One of the useful documents in the estate planner’s tool kit is the power of attorney. Briefly, a power of attorney allows a person (the “principal”) to name another individual (the “agent” or the “attorney-in-fact”) to act on the principal’s behalf, typically in financial and health matters. A power of attorney may be “general” or “limited,” meaning it can authorize the attorney-in-fact to act broadly on the principal’s behalf, or it may restrict the attorney-in-fact’s authority to certain enumerated types of conduct (i.e., a limited power of attorney may apply solely to acts involved in the sale of a principal’s real estate). In addition to being “general” or “limited,” a power of attorney may also be “durable,” meaning the power of attorney remains effective in the event of a future disability or incapacity of the principal. For purposes of this article, the power of attorney is to be considered a durable general power of attorney, meaning the power of attorney is effective immediately upon execution, it authorizes the attorney-in-fact to act broadly on the principal’s behalf, and it remains effective in the event of any subsequent disability or incapacity of the principal.
New Jersey’s Revised Durable Power of Attorney Act, as codified in N.J.S. 46:2B-8.1 et seq. (the “Act”), grants broad authority to an attorney-in-fact to act on a principal’s behalf. The Act provides: “All acts done by an attorney-in-fact pursuant to a durable power of attorney during any period when the power of attorney is effective in accordance with its terms, including any period when the principal is under a disability, have the same effect and inure to the benefit of and bind the principal and the principal’s successors in interest as if the principal were competent and not disabled.” N.J.S. 46:2B-8.3. This section purports to state that the acts of the attorney-in-fact are binding upon the principal and the principal’s successors in interest, suggesting that the acts of the attorney-in-fact have the same effect as if the principal had acted himself or herself. While this is true, the law in New Jersey requires more.
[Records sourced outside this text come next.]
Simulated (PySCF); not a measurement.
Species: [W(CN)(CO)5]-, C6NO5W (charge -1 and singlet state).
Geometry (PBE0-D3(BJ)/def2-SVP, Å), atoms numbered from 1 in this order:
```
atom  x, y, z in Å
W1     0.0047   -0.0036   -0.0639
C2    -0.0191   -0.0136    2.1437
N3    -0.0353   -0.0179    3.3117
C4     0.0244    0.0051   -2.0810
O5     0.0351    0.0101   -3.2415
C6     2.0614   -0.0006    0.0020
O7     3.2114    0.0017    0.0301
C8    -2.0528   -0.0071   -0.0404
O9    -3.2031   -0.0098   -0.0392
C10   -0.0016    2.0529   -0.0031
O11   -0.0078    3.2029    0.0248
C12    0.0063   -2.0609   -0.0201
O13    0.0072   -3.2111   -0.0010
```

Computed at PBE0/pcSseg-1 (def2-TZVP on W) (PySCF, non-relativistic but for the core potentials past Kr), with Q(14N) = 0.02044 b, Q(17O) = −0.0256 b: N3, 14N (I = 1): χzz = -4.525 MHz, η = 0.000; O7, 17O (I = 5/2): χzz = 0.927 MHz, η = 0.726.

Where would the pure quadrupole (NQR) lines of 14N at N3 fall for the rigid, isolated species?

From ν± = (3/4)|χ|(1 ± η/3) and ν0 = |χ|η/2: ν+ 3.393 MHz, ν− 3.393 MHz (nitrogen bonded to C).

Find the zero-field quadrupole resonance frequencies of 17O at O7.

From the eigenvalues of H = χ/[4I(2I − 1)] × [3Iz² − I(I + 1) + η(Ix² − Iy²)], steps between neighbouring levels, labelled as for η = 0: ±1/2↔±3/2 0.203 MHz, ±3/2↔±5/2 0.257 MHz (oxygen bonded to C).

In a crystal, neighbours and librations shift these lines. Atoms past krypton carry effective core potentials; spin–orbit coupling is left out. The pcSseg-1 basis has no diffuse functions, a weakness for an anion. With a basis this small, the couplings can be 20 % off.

New Jersey law imposes a higher duty upon an attorney-in-fact acting on behalf of a principal under a power of attorney. An attorney-in-fact in New Jersey has a fiduciary obligation to the principal and must act “within the powers delegated by the power of attorney and solely for the benefit of the principal.” N.J.S. 46:2B-8.13.a [emphasis added]. A common situation in which a power of attorney may expressly authorize an attorney-in-fact to act, but where the act will be prohibited, involves lifetime gifts. While an individual generally has broad power to make lifetime gifts of his or her own property, unfettered by any restrictions or constraints, an attorney-in-fact operating under a power of attorney does not have that same authority. An attorney-in-fact may not use the principal’s resources unilaterally to favor himself or herself in ways that are contrary to the principal’s wishes.